To humor you though,
The 14th amendment does not apply becuase that restricts State action.
The 5th doesn’t apply becuase no one has been deprived of life, liberty or property. The 9th and 10th do not apply becuase the constitution specifically grants the power to the Senate to make its debate rules.
How about you answer his claim (Post 124) that there is no difference in how you refer to the ad hoc inferential leaps of others, but claim to make none yourself.
I don’t have an opinion on this issue, I am just here because I see you ducking issues, and I want to see which way you duck this one, so I can learn how to combat Hand-waved away questions better in the future.
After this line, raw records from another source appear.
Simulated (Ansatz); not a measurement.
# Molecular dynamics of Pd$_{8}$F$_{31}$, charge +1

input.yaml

But it does lay out the powers of the federal governent over the states, if only by implication – the Commerce Clause’s dormant counterpart, for example.
Why not, necessarily? More to the point, why didn’t the Framers set forth the states’ sovereign immunity in the document? It’s fine to assume that the federal government can only do to the states what the Constitution says it can do to the states, but isn’t it equally reasonable to believe that where the Constitution explicitly granted the federal government power vis a vis the states, such power is plenary? Why are we supposed to know that states can’t be sued without their consent, when the Constitution clearly puts no condition on federal jurisdiction over suits between citizens and states?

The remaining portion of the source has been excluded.